Thursday, May 04, 2006

Writing - Part I: Throwing stuff onto paper

or onto a glass screen coated with alchemy and bombarded with a stream of electrons

Sitting in my ideas file is a list of multipart or recurring topics to write about. One of these topics is writing itself.

I'm currently working on a funding application for my PhD, involving Seahorses (genus Hippocampus) and the University of Zurich. In the process of writing this 10-page formal panhandling, I'm getting lots of good feedback from the potential PhD supervisor in Zurich, Dr. Tony Wilson. A few days ago I sent him a very rough draft of what I had so far, which is mostly a series of loosely-related paragraphs introducing the big ideas behind what I'd like to do for my doctoral work. He replied today, and was quite positive, which is nice as I was tormented by a quiet voice in the back of my head that kept saying things like "it's crap, he'll hate it, he will be horribly disappointed with you for writing this shite" et cetera.

Anyways, one of the things he said early in the email was
So far so good... You've been good about getting your thoughts down on paper, which I find to be the toughest part of writing a paper. Now the polishing begins...

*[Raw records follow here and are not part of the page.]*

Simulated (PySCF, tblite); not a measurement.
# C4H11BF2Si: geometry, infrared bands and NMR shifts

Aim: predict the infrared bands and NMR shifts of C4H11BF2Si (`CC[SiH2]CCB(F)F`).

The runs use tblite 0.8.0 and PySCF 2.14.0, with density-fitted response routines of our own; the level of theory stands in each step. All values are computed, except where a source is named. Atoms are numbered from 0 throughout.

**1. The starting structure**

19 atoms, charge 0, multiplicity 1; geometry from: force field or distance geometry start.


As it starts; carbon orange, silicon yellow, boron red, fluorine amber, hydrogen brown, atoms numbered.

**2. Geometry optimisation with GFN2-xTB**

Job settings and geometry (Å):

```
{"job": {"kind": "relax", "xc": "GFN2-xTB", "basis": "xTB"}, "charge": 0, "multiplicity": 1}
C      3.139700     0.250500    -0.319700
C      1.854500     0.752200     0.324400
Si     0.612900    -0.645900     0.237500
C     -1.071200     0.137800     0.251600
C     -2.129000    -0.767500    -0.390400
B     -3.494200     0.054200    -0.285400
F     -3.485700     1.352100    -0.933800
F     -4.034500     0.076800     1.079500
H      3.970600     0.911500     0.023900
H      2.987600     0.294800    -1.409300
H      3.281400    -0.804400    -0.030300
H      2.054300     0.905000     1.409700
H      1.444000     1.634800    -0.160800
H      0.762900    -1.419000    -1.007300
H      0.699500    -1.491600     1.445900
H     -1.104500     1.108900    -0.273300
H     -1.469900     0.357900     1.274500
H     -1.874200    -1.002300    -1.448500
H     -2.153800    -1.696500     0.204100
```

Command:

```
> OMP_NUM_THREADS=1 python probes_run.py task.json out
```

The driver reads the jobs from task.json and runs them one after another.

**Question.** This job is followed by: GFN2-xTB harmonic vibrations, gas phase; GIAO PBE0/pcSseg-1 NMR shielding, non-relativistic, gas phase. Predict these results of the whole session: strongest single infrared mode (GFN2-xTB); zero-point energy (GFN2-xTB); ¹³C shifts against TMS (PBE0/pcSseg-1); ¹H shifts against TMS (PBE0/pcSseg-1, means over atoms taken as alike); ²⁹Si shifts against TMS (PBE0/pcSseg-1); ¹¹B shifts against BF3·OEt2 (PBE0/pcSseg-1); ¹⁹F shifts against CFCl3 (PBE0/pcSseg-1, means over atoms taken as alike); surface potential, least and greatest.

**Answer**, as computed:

This is really positive, but somewhat surprising to me. I find one of the easiest parts of writing to be the initial vomiting of text onto paper or a computer screen. Actually, I can type much faster (and orders of magnitude more legibly) than I can write, so the computer screen is more relevant.

There's an adage that was given to me repeatedly while I was writing my M.Sc. thesis: Good writing is re-writing.
I find this to be completely true - the first pass of information I commit to the keyboard is generally pretty close to unreadable, but I only have to go through it twice to craft something fairly good. Excellence, of course, takes much longer.

So now I have to stop procrastinating here, which I justify as writing-practice, and return to this funding application. More text-vomiting, but also much more editing and re-writing. When I feel the need to procrastinate some more, I'll write part II of this open-ended series.